Webworkers: How to not compete on price

Once again, Jeremy nails the question of how to differentiate your web based business:

… take a look at what (customers) are complaining about …

* Missing delivery dates

* Inconsiderate, rude responses

* Canceling projects

* No phone support

* Not responsive

* No consistency when it comes to who is working on the project

Don’t respond to an RFQ with just price – talk about service excellence!  Talk about points of differentiation!

On That Software Guy’s FAQ page, I talk about my Zen Cart module development services this way:

As with most things in life, with freelance software developers, you get what you pay for.

  • My Quantity Discounts and Better Together modules have been downloaded over 8,000 times each. If you look at the total download statistics for That Software Guy’s contributions, you’ll see my contributions have been downloaded over 40,000 times.
  • I have been doing commercial software development for over 20 years.
  • I have a proven track record of delivering highly functional software.
  • That Software Guy, Inc. has been in business since 2003. Government fees, insurance, accounting and tax preparation costs and other forms of fixed overhead are in excess of $1,000 per year. I wouldn’t keep the business open if it weren’t consistently making money, and the only way to make money consistently is by delivering a service which people value.
  • I am a PayPal verified, native speaker of English who’s a US resident and in the phone book.
  • Communication is a critical success factor. Is someone who doesn’t speak English really going to be able to make sense of your business needs and create proposals that work for you?

If you compare value rather than cost per hour, you’ll see that it makes more sense to hire me. Better contractors produce better results.

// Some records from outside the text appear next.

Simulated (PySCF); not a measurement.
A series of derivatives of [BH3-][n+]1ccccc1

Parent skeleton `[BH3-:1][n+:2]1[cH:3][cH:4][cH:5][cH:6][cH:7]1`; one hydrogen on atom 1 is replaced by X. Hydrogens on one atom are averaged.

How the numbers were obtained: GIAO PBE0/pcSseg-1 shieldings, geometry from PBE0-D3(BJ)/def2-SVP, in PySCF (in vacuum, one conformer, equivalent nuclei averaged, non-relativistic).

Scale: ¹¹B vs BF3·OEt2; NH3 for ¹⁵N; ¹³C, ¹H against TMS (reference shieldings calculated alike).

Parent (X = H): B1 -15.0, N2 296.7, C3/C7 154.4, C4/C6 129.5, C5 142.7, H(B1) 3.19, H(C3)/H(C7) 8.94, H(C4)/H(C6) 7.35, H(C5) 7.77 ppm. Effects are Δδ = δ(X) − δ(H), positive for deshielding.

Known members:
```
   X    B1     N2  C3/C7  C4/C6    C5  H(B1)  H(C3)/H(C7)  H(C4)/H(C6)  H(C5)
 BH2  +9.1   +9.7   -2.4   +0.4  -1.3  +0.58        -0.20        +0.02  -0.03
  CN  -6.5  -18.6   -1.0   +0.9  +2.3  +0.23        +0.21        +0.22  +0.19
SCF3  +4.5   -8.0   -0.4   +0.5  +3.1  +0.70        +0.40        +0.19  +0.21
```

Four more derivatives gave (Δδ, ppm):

How can you differentiate your business?

Create like Hugh MacLeod

I’m a big fan of @gapingvoid. And I’m anxiously awaiting his book. But in the meantime, I’m reflecting on his top ten tips for being more creative:

1. Ignore everybody.

2. The idea doesn’t have to be big. It just has to change the world.

3. Put the hours in.

4. If your biz plan depends on you suddenly being “discovered” by some big shot, your plan will probably fail.

5. You are responsible for your own experience.

6. Everyone is born creative; everyone is given a box of crayons in kindergarten.

7. Keep your day job.

8. Companies that squelch creativity can no longer compete with companies that champion creativity.

9. Everybody has their own private Mount Everest they were put on this earth to climb.

10. The more talented somebody is, the less they need the props.

You can even read the rest of the tips if you want to keep going.

MMM: In praise of Georges Doriot

Harvard Business School professor Georges Doriot started the world’s first venture capital firm, American Research & Development (ARD). Professor Doriot said,

“I want money to do things that have never been done before.”

If reading sentences like this gives you a boner, then now’s the time to start your own company. Tomorrow’s millionaires are being made today. What are you waiting for? Start now.

Three words from Seth Godin about email

Seth Godin speaks to Google – a wonderful talk that’s well worth an hour of your time. Most interesting story: creation of Hallmark collectible ornaments (about halfway through), with followup marketing by email. Takeaway: the most effective email campaigns are

  1. Anticipated
  2. Personal
  3. Relevant

The “email blast” approach has never worked, will never work, and will likely land you in hot water. Take the time to do it right.

That Software Guy works with MailChimp on email promotions. Check out their resource library to see the depth of their expertise. Reasonable prices for small businesses too.

RIP J.R. Simplot – from chips to chips

J.R. Simplot passed away today.   A real Horatio Alger story – started in business at 14.

In 1923, he left home with four $20 gold coins and paid $1 a day for room and board at Declo’s only hotel. As a shrewd young businessman, Simplot bought interest-bearing scrip paid to teachers who also were boarding there for 50 cents on the dollar.

Question: is there anything you can buy today for fifty cents on the dollar?    His story comes wonderfully full circle:

n 1980, at age 71, Simplot took a gamble on the next generation of businessmen, giving Ward and Joe Parkinson $1 million for 40 percent of what would become computer chip maker Micron Technology Inc. Over the years, he pumped in $20 million more to help Micron build its first manufacturing plant and to stay afloat. Micron went on to become a major producer of DRAM memory chips, which are used to store information in personal computers.

Question: if you can’t run your own business, can you take an ownership stake in someone else?  Dreams need funding today.